Several different mitigations for buffer overflows exist which can be implemented during compilation. In some situations, they can be bypassed but they still offer an added layer of protection to help prevent or increase the complexity required for exploitation of buffer overflows. These are not new and have been around for a good while now, its 2018 and yet still many applications are being compiled without these protections.
32 bit vs 64 bit
Due to the differences in the way that exceptions are handled between 32-bit and 64-bit applications, only the 32-bit version appears to be exploitable to run arbitrary code. The 64-bit version can be overflowed which will lead to a crash but there wouldn’t be any benefit in doing this from an attacking perspective.
Windows has some inbuilt protections which, when enabled, can help protect the end user from SEH based buffer overflow attacks. One of these, known as SEHOP (Structured Exception Handler Overflow Protection), enforces an integrity check of the SEH chain before permitting execution. It does this by creating a symbolic record at the end of the records and, at the point when an exception is raised, it checks to make sure that this is still present, thereby determining the integrity of the chain. If the integrity has been impaired, it will safely terminate the process. SEHOP can be enabled via Group Policy settings.

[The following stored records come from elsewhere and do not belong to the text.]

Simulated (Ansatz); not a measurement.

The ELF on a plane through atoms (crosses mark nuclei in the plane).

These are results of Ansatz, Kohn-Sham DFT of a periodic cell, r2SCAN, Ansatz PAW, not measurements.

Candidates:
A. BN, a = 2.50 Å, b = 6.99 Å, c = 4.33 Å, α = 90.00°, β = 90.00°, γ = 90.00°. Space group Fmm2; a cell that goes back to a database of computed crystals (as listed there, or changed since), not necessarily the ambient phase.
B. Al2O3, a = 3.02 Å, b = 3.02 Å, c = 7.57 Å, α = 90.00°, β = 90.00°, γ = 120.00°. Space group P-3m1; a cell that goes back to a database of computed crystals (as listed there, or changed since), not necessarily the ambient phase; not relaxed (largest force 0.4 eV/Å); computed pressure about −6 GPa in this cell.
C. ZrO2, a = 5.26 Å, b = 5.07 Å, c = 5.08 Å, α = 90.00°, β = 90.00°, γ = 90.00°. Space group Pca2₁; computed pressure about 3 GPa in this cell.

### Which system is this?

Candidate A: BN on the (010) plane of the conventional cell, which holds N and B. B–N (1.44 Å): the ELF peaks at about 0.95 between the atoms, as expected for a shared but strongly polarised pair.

An older protection mechanism known as SAFESEH, can be set via a compilation flag. This works by comparing a table of known safe exception handler addresses with those in the chain before jumping to them. However, this technique has some downsides, one being including the requirement to recompile binaries with this flag to benefit from its protection.
A personal note
Having recently passed my OSCE exam (which was an amazing experience and I fully recommend), I was looking to find something I could use my new found skill set to practise on. Finding this (while not the most exciting) was certainly rewarding and taught me some additional techniques that I may not have otherwise come across. However, the teaching was done by security professionals who have written some insanely useful and easy to follow tutorials. I want to extend a big personal thank you to all who spend their time writing these tutorials and guides. Two of the guides I used for Venetian Shellcode can be found below but the entire set of guides are invaluable for exploit development.
- Corelan – https://www.corelan.be/index.php/2009/11/06/exploit-writing-tutorial-part-7-unicode-from-0x00410041-to-calc/
- Fuzzysecurity – http://www.fuzzysecurity.com/tutorials/expDev/5.html
Disclosure Process
- 15 June 2018 – Reported vulnerability to Solarwinds
- 25 June 2018 – Update from Solarwinds that development team would be in further contact
- 05 July 2018 – Contacted Solarwinds again to see if there had been any updates
- 06 August 2018 – Requested update, vendor acknowledged the vulnerability and reported that remediation work was underway
- 13 August 2018 – Vendor contacts Nettitude to inform them that version 12.1 has been released which contains a fix for the reported issue.
- 06 September 2018 – Public disclosure